Hi Ralph,

Sorry for the late reply, something along the lines of "swamped" ;-)

> On 03 Sep 2015, at 16:04 , Ralph Castain <r...@open-mpi.org> wrote:
> The purpose of orte_max_vm_size is to subdivide the allocation - i.e., for a 
> given mpirun execution, you can specify to only use a certain number of the 
> allocated nodes. If you want to further limit the VM to specific nodes in the 
> allocation, then you would use -host option.

*nods* Thanks, thats also how I interpreted it.

> It’s a little more complicated for your use-case as orte-dvm defines the VM, 
> not orte-submit. The latter simply tells orte-dvm to launch an application - 
> the daemons have already been established by orte-dvm and cannot change. So 
> if you want to setup orte-dvm and then submit to only some of the nodes, you 
> would have to use the -host option. Note that -host supports an extended 
> syntax for this purpose - you can ask for a specific number of “empty” nodes, 
> you can tell it to use only so many slots on a node, etc.

Ack. My question originated from running the dvm on a limited set.

> I’m confused by your examples because the max_vm_size values don’t seem 
> right. If you have a VM of size 1 or 2, then max_vm_size can only be 1 or 2. 
> You can’t have a max_vm_size larger than the number of available nodes. This 
> is probably the source of the problem you are seeing - I can add some 
> protection to ensure this doesn’t happen.
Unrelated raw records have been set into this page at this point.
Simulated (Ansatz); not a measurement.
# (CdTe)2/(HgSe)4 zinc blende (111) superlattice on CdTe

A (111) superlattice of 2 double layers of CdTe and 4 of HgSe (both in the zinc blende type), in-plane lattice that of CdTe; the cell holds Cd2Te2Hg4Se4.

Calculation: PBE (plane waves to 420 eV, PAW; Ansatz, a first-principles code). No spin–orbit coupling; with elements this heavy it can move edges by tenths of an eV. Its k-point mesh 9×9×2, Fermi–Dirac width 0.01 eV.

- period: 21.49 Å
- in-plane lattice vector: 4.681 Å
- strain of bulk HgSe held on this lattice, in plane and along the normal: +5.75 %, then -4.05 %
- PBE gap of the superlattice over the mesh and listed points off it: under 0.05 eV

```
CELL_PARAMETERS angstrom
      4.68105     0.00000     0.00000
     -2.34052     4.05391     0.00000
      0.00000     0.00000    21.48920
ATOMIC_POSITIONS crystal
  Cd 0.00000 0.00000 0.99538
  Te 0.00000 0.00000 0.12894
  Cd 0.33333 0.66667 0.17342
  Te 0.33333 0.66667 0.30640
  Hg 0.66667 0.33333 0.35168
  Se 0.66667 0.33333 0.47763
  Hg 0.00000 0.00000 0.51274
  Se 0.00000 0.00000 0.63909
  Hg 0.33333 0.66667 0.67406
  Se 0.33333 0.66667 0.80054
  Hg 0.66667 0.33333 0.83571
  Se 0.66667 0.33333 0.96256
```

I screwed up my write-up, the actual calls were correct, but I understand your 
confusion :-)
(In my code I have a "reservation size", which I mixed up with the VM size in 
my original mail)

> We don’t appear to support either -host or -np as MCA params.
> I’m not sure -np would make sense,

I probably agree with that.

> but we could add a param for -host.

Yeah, that would help.

> We do have a param for the default hostfile, but that probably wouldn’t help 
> here.

I was expecting such a thing actually, that also raised my MCA question.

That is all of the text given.